Fourth Quarter of 2015

On June 29, 2015, the Company purchased all outstanding stock of a privately-held company that designs and manufactures equipment for the oil and gas industry. The acquisition further enhances and complements the Company's existing capabilities in the oil and gas market and will be reported in the Company's CPS operating segment. Consideration for the acquisition consists of cash of approximately $13.9 million plus up to an additional $23.5 million if certain annual earnings targets are achieved in the first five years following the date of acquisition. The fair value of contingent consideration was determined to be $11.0 million using a risk-neutral Monte Carlo model based on significant inputs that are not observable in the market. Contingent consideration will be remeasured periodically during the five-year contingency period with changes in fair value recorded in the Company's consolidated statements of income.

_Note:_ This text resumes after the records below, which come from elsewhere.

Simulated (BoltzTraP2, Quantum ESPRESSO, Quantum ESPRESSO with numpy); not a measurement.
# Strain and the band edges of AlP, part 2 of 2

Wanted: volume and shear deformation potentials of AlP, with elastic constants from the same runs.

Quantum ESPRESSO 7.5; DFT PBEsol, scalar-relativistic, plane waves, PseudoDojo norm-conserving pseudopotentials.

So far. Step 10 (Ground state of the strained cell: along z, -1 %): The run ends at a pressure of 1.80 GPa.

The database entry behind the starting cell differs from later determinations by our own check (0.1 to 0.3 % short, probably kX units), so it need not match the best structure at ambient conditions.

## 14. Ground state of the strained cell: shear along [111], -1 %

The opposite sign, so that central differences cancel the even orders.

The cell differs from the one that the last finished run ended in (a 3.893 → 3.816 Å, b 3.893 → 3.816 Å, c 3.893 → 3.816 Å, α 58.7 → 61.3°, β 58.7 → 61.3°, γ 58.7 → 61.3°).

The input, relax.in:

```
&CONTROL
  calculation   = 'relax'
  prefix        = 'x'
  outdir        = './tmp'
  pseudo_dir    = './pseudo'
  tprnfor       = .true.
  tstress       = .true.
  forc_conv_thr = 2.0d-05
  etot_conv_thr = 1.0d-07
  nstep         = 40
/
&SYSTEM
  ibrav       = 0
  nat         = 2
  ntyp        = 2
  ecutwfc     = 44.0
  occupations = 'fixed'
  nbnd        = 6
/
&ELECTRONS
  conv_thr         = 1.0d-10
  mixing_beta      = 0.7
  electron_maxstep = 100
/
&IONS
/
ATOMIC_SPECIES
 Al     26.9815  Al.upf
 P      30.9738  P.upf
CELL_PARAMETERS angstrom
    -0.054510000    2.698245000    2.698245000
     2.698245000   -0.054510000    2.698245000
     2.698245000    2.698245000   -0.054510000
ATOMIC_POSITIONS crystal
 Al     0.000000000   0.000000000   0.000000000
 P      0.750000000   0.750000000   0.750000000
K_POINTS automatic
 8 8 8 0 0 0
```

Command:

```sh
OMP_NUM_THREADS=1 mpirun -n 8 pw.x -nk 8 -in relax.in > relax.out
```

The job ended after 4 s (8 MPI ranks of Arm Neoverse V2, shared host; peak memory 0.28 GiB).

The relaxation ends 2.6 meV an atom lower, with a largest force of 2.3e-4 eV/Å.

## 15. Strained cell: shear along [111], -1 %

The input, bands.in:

The acquisition did not significantly affect the Company's financial position or results of operations for 2015. The allocation of the purchase price to the tangible and identifiable intangible assets acquired and liabilities assumed was based on their estimated fair values as of the date of acquisition. Management is in the process of finalizing fair value amounts for certain assets acquired and liabilities assumed.

The following represents the Company's preliminary allocation of the purchase price of $24.9 million to the acquired assets and liabilities assumed:
 
(In thousands)
Current assets
$
29,673

Noncurrent assets, including identifiable intangible assets of $9.6 million and goodwill of $0.9 million
23,605

Current liabilities, including debt of $15.3 million that was repaid immediately after closing
(27,757
)
Noncurrent liabilities
(615
)
Total
$
24,906



Goodwill and identifiable assets are recorded in other non-current assets on the consolidated balance sheets. Identifiable intangible assets, consisting of customer relationships, trade names and order backlog, are being amortized over one to three years.

Third Quarter of 2014

On April 28, 2014, the Company acquired a manufacturing operation that primarily produces industrial-related products serving multiple end-user markets. The Company also entered into a master supply agreement with the acquiree in connection with this acquisition. Total consideration paid for this acquisition was $40.2 million, consisting of $25.4 million of cash and non-interest bearing notes payable with a discounted value of $14.8 million.

First Quarter of 2014

On December 18, 2013, the Company acquired a manufacturing operation in the oil and gas industry that increased the Company's precision machining, assembly, integration and test capabilities. The Company also entered into a master supply agreement with the acquiree in connection with this acquisition. Cash consideration paid by the Company for this acquisition was $54.1 million.